Title: HPC System Administrator
Location: Los Angeles, CA (2 days/week Onsite)
Duties Need to perform:
Serve as a technical expert and assume full responsibility for the OARC HPC backup environment.
- Design, implement, enhance, and maintain a backup system supporting OARC's high performance research cluster storage.
- Project needs for hardware and software upgrades required to maintain reliability in the backup environment.
- Monitor the state of the backup system, ensure proper backup coverage, and ensure backup targets (RTO and RPO) are being met.
- Analyze file-level metadata pertaining to the Hoffman2 storage system, and develop reports that communicate the current state of the backup system.
- Write scripts for management and reporting as necessary to integrate the backup system into the OARC HPC environment.

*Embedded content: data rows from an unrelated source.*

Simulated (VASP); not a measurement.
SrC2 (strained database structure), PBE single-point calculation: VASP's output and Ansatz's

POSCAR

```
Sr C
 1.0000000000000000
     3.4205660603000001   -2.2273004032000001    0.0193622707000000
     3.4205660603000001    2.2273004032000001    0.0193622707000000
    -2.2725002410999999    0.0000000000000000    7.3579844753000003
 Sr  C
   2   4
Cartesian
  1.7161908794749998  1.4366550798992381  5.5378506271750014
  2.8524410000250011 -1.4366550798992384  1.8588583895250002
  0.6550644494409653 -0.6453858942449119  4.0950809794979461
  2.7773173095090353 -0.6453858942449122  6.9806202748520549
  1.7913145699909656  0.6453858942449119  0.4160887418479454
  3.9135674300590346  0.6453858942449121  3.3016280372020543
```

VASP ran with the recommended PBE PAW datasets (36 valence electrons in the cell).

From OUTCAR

- Write SQL queries and construct well-designed database and table structures and schema to support the backup system, as needed.
- Document the backup system and train others on its use.
Assist in administration of multiple components of HPC cluster systems running Unix-like operating systems.
- Write and support scripts to automate routine system administration duties. (E)
- Install operating systems, system components, and applications in bare metal, and VM, and cloud-based environments. (E)
- Monitor systems for security problems, perform security audits, and take preemptive or corrective action as necessary. (E)
- Maintain and upgrade technical and operational documentation as it pertains to the HPC environment. (E)
Address system and user- -related client issues submitted through support tickets. (E)
- Perform tasks related to physical infrastructure including computer servers and cabling. (E)
Maintain Knowledge:
- Maintain current knowledge of new programming languages and techniques, hardware and software architectures, network fabrics, storage systems, and other technologies that will or could impact the OARC high performance research computing environment. Propose ways to apply new technology and techniques to the OARC environment. (E)
- Maintain current knowledge of the OARC technical environment, including software tools, operating systems, system software, and the OARC network.
- Maintain current knowledge of security issues which might impact OARC systems. (E)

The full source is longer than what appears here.